Today's TV viewers want more content from an increasing number of sources, and that means that Internet delivery is a growing phenomenon. With hybrid technologies emerging, it is reasonable to expect that television broadcast will increasingly use the Internet to expand throughput beyond that afforded by a single RF channel. But there are limitations to the Internet that must be understood in order to capitalize on this commodity, and some of those constraints are being overcome by new technologies.
Streaming Can Now Provide a High Quality of Service
In general, Internet TV is a means to provide streamed video content to a PC, STB or Internet-connected TV, by means of an Internet connection. Internet Protocol Television, or IPTV, refers to a special case where a full-time TV subscriber connection is established by means of a dedicated line (and channel) to the telephone system central office. It is envisioned, however, that many Internet TV viewers will get their content though their Internet connection, and as such, receive OTT video service that shares bandwidth with other Internet traffic.
This sharing of bandwidth creates a QoS challenge for Internet TV service: While a terrestrial channel has a fixed bandwidth (i.e., 19.2Mb/s in the U.S.), an Internet TV service must share the bandwidth, both locally (e.g., within a viewer's household) as well as regionally (e.g., with other subscribers). This means the bandwidth available to a receiver can vary continuously over a wide range, and different subscribers may have different levels of guaranteed service, as well. Lowering the video bit rate to the least common denominator would result in poor video quality to everyone; to deal with this, several technologies are available.

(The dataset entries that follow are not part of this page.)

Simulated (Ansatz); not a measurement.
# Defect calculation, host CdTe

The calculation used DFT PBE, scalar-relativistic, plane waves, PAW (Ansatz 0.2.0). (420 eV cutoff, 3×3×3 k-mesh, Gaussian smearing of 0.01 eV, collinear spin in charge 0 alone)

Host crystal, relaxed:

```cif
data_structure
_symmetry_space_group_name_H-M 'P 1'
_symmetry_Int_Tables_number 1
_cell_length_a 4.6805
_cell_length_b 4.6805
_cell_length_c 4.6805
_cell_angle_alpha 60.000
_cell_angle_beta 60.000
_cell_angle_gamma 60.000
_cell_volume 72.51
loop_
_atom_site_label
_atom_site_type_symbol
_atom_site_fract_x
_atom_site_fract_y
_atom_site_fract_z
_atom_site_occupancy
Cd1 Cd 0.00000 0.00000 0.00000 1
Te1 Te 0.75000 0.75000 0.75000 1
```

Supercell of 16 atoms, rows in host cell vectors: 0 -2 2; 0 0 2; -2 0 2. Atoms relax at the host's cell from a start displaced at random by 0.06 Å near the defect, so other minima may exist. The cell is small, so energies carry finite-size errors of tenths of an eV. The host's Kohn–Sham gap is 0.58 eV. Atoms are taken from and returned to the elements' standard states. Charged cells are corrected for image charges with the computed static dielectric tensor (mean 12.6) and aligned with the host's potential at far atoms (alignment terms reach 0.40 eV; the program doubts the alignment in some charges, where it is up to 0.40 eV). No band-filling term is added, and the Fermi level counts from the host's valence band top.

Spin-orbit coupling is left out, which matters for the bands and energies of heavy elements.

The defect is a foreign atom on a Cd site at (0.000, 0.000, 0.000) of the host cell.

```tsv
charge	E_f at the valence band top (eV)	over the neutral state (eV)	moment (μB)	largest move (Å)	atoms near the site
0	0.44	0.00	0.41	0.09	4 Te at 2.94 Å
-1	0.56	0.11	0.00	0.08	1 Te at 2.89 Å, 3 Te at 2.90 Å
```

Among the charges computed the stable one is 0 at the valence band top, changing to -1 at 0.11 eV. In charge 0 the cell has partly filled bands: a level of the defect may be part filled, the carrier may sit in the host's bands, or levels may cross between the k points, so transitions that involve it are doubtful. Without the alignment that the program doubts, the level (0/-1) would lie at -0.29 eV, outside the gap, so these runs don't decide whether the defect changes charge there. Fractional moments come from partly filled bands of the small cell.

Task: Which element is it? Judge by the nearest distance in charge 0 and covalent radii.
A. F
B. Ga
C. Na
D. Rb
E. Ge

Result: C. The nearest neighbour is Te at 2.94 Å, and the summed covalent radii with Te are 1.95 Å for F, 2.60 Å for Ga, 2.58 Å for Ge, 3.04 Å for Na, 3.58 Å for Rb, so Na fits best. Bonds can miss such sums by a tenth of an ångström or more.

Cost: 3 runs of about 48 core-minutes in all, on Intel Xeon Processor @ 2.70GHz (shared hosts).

Progressive Download vs. Streaming
The simplest way to deliver video over the Internet is to use progressive download, sometimes called “HTTP streaming.” This is simply a bulk download of a video file to the viewer's terminal (i.e., Internet-connected TV, STB, PC, etc.). A temporary copy of the file is stored on the user's device, typically on a hard drive, and playback can start after a sufficient amount of the file has been downloaded. This means that content will always incur a considerable delay before it is available to be viewed, which makes a live service rather difficult to implement. However, because the files are downloaded using TCP, there can be a nearly 100 percent assurance that every single bit was transferred correctly.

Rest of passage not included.